TURING'S HALTING PROBLEM ALGORITHMIC INFORMATION THEORY AND SHANNON'S THEORY

James Constant

math@coolissues.com

Shannon's Information Theory Finds that Proofs of Turing's Halting Problem and Algorithmic Information Theory are Invalid But Likely to Reformulate by Setting Decisional Thresholds

Algorithmic Information Theory (AIT)

Algorithmic Information Theory (AIT) teaches how a piece of information can be reproduced by an algorithm which indicates the "complexity" or "randomness" of the piece of information. The theory relates to Kurt Godel's incompleteness theorem and Alan Turing's Halting Problem (THP) from which Gregory Chaitin proves that there is no algorithm for testing whether any algorithm is the shortest way to compress a given piece of information, and therefore no true measure of the complexity of any sort of formal numeric entity.¹. AIT asserts two definitions, its presumed axioms, and a corollary:

AIT Complexity Axiom: The amount of information in a given sequence of characters (string) is defined as the length of the shortest least complex program which will produce that string as output. One way to think about this is to regard the AIT information content as the lower limit to the compressibility of the string. This quantity is known variously as Kolmogorov complexity, algorithmic complexity and program-length complexity. AIT holds that a compressed representation of a string and the string itself are the same amounts of information. This differs from standard theory which tells us that compression degrades the information in a string.

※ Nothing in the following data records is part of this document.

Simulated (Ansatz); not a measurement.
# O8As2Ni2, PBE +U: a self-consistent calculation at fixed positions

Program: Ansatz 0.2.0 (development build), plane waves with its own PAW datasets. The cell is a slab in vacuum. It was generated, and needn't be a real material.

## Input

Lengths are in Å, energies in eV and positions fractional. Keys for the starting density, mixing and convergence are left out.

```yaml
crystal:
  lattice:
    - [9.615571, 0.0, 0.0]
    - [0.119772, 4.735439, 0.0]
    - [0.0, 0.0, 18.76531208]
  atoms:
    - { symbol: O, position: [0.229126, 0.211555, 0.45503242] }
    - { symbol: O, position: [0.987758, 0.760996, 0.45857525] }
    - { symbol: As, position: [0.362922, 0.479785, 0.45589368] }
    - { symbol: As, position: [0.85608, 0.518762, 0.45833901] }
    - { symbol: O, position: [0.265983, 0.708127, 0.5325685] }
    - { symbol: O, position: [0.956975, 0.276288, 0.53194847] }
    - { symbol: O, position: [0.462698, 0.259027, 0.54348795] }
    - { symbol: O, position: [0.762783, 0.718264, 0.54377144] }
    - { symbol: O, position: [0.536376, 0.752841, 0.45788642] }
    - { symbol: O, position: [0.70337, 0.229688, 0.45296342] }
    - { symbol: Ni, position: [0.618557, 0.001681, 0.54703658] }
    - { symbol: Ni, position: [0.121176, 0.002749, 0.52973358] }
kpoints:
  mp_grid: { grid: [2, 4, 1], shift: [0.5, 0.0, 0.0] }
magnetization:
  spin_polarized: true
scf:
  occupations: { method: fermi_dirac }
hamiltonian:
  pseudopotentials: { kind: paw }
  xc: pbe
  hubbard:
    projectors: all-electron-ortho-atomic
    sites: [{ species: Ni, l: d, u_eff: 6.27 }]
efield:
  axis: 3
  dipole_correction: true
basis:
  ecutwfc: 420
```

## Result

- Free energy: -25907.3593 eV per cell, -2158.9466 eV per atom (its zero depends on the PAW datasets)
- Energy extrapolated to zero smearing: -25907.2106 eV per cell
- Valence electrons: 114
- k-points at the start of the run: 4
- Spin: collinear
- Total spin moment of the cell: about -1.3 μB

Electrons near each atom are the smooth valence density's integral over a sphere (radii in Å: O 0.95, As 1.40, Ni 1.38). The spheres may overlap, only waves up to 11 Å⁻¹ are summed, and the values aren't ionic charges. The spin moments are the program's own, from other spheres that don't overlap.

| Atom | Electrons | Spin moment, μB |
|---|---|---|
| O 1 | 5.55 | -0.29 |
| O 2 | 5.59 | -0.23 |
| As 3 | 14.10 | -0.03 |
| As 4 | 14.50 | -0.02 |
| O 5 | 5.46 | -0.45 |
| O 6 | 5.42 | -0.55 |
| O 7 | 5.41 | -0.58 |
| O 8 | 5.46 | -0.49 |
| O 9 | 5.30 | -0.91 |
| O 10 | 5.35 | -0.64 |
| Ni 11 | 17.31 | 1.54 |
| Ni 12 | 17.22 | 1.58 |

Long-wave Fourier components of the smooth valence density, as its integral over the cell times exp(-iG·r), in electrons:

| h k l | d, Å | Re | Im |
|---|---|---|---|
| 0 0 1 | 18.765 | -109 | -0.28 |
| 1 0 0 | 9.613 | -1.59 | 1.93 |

AIT Randomness Axiom: A string is said to be random when its own length is equal to its program-length complexity - i.e. the string is as short as the shortest program that would produce it as output. This differs from the usual definition of randomness, which is a statistical one, specifying that all substrings (of up to a certain length) must appear equally often in the string.

AIT Randomness Corollary: One interesting feature of AIT's definition of randomness is that it is in general undecidable whether a string is random - because the shortest program that produces a given string as output is uncomputable, except when N is finite. These facts tend to go against there being many practical applications of AIT.

The terms Algorithmic Information Theory and program-length complexity were coined by Chaitin to describe features of his own work on the foundations of mathematics.

Turing's Halting Problem (THP)

Turing showed that no algorithm, no mathematical theory, can ever tell us which computer program will halt and which will not. His proof was made by the method of reductio ad absurdum variously known as "proof by double negation" or "proof by contradiction". A proof by contradiction is a weak proof and is rejected by some. It proves a theorem by assuming that the conjecture is false and finding that it is a contradiction. When a contradiction is found the conjecture is then "proved" to be true. Marilyn vos Savant tells us that

"Proof by double negation is fraught with dangers. For example, lets say the human animal can see only in black and white . . . We want to prove that an object is white, so we manage to prove that it isn't black. By double negation, the object is proved to be white. But considering all the colors of the rainbow, this shouldn't be a valid proof. Maybe the object is red. But how would we know it? Reductio ad absurdum is an "indirect proof". Its opposite is known as a 'direct proof', which satisfies the most stringent requirements"²

Clearly, the increased strength of a proof by contradiction rests upon the decreased absence of other colors. In the context of THP, considering all colors of the rainbow of information, from a complete or no correspondence between a compressed representation of a string and the string itself, THP shouldn't be a valid proof. Maybe the compressed representation of a string is only a fraction of the information of the string itself. But how would we know it? The answer follows.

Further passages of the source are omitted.